December 9, 2014 at 8:31 pm
Hi All,
One of my requirements is to generate a unique id for a source that has about 40 odd columns of which I need 30 odd columns for this. Identity is not an option, unfortunately. All the columns set on this table to varchar(255)
My syntax is basically hashbytes ('MD5',col1+col2+col3+col4......). I set this as a Persistent computed column.
This works perfectly when I use an identical copy of my actual table but with fewer records (a few thousand instead of a few million). On the actual table, every single record has a null for this computed column. I did a simple select for it instead of a computed column and that too came back with just nulls.
I have thought of two things - maybe hashbyte will take the set size of the column(s) instead of the true size and since 255x30 is a lot bigger than 8000, it comes back with null having failed the size option? But if that were true, why does it work on a smaller data set with the same exact column size?
Suppose one of the columns has a NULL in the col1+col2+col3... for a record. Would Hashbyte generate a null if a single column, in a list of concatenated columns, has a null value?
Haven't been able to fix the issue, so any help will be appreciated.
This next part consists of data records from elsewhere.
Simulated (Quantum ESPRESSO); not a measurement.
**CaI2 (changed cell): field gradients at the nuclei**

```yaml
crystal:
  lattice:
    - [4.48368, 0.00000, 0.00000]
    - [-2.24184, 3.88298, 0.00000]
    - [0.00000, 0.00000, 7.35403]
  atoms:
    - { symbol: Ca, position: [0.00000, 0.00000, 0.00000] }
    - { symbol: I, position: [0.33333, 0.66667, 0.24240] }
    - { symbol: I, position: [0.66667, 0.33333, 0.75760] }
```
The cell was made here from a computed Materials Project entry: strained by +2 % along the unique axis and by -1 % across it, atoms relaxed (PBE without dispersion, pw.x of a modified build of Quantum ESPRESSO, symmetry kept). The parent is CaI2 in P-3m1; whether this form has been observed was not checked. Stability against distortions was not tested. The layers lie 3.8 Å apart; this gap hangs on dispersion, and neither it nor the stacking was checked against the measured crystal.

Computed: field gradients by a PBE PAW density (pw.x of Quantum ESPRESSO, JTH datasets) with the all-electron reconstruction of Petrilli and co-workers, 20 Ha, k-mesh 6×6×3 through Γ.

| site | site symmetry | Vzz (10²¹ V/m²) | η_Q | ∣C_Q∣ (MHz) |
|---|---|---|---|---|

December 9, 2014 at 10:45 pm
Null + Anything = NULL
... but that may not be the problem because HASHBYTES will return an error on a "void", which would be produced by a NULL concatenation.
--Jeff Moden
Change is inevitable... Change for the better is not.
December 10, 2014 at 2:01 am
Nulls may be of different types. So nulls in some columns may be a problem. HASHBYTES raises an error on 'untyped' null. Compare
select HASHBYTES('MD5', ''+null);
select HASHBYTES('MD5', cast(null as char(1)));
select HASHBYTES('MD5', null);
December 12, 2014 at 4:44 pm
Thanks for your help.
Indeed, it was null causing the issue. I checked with hashbytes('md5', 'hello'+'') and hashbytes('md5', 'hello'+null)
column names wrapped within isnull fixed the issue.